Posting daily at 1pm central about all kinds of things. One day it's dating, the next it's TV commercials. I hope you're entertained. Professional photos on SmugMug – https://benwilder.smugmug.com
I don’t think Piper was always eating everything but as she got older, her appetite expanded. Kind of like when you become an expert at something and crave a bigger challenge. That’s how she was with eating. Food? Nah, that’s for peasants.
Piper ate a lot of things that should not be eaten. Well, I take that back. One of them was actually food, I suppose. Have you ever seen a seahorse? One random day we found one on the shore, it had already died somehow. It’s not every day that you find a seahorse so I brought it up to the house to, I don’t know, have it on display. Yeah, that didn’t last long. Just for a moment Piper was left on the porch of the beach house and you can guess what happened when she was unsupervised out there. Seabiscuit went bye bye.
She’s eaten books, papers, napkins, as seen in this library book I eventually had to pay for.
I’ll just get this out as quickly as I can: She’s also had a used tampon in her mouth. I’ll spare you any pictures. The lengths that pup went to digest things was pretty impressive. I guess she had the stomach for some wild things, I’ll give her that! Everything was ranked #1 in her belly, but she will always be #1 in my heart.
Piper loved being in the woods. She’d go to the nearest forest anytime the opportunity presented itself, which was more than I liked, that’s for sure. Not because I wanted her to be unhappy, it’s just that I worried for her. Her nose got her into some pretty delicate situations. Maybe she was chasing a rabbit. Or I had looked the other way for a few seconds too long. Then boom, she was off and running!
Here I go again on my own… traveling down the only road I’ve ever known…
It’s a blessing and a curse having a beagle. On the one hand, I love that Piper was very good at hunting without a single session of training. But on the other hand, like I said, it made me nervous because she wasn’t really afraid of anything. In Tennessee that’s mostly OK where wildlife is concerned. But once we moved to Florida, all I could imagine was Piper having a run-in with a gator or a snake and how I’d manage explaining to authorities that Piper dominated them both.
OK, I’m just being silly. Piper never had an encounter with an alligator or snake (that I’m aware of) but the most scared I ever felt was a day she was gone for 4 hours on the coast of Florida where there are gators, snakes, and bears. I searched, my whole family searched (we were in the middle of a beach family reunion), but we all came up empty. It wasn’t until later that day we got a call from a nearby vet’s office that someone had picked up a beagle trotting along the only paved road in the area. She had travelled miles and someone miraculously found her and took care of her for one night. I picked her up the next day. To this day, she never told me what she did or where she went, I guess that’s a secret I’ll never know!

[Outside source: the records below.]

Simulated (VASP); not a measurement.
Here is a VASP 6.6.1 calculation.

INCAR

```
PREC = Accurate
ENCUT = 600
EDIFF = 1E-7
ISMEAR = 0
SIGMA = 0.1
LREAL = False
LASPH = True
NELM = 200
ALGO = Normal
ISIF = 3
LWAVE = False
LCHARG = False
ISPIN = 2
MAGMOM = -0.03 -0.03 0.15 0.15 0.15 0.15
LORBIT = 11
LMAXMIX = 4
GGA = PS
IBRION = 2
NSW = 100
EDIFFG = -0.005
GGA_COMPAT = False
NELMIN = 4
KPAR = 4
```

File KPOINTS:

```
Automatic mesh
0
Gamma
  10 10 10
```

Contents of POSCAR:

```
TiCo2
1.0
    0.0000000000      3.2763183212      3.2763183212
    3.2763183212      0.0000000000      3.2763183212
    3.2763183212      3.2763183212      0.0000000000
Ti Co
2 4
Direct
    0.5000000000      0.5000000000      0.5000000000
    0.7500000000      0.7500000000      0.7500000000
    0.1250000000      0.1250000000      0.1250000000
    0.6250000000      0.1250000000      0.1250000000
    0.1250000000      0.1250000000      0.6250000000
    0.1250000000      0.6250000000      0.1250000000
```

I miss my wandering beagle. Even when she played Houdini, she always somehow made it back home. I loved being with her and I don’t think there will ever be another one for me like Piper.
Piper was as curious as a private investigator and this characteristic of hers showed up a lot. When she was a puppy and the washer was open, she couldn’t resist giving the dishes a quick once-over before they were washed.
Many years later but the same curiosity. How cute, right? But it wasn’t always adorable, I’ll admit. Her being food driven meant I had to be strategic about everything in the home and in the last few years, in the camper.
Treats seemed to help guide her decision-making so it was smart to have a few on hand at any given moment (and I didn’t have them on hand enough!).
It’s kind of weird now that I don’t have that awesome, food-driven dog to watch out for. I’m less cautious setting Asia’s (my other dog) food out in the morning or afternoon. I can leave books on a table and not fear for their shredded safety. But I miss Piper terribly still. Her threat of chewing things kept me on my toes and now I just think about her every time I see something she would’ve loved to destroy or eat.
For Piper, it was the exact opposite! For every dog she met (and every dog was inferior to her highness 👑), she loved people more. She never told me exactly what it was about dogs that annoyed her so maybe let’s just say she was a diva… kind of like her dad. 🔥
Piper, go play with that dog! Nah. Piper, help that dog find some rabbits! No thanks. People, on the other hand, she loved people almost as much as she loved chasing rabbits.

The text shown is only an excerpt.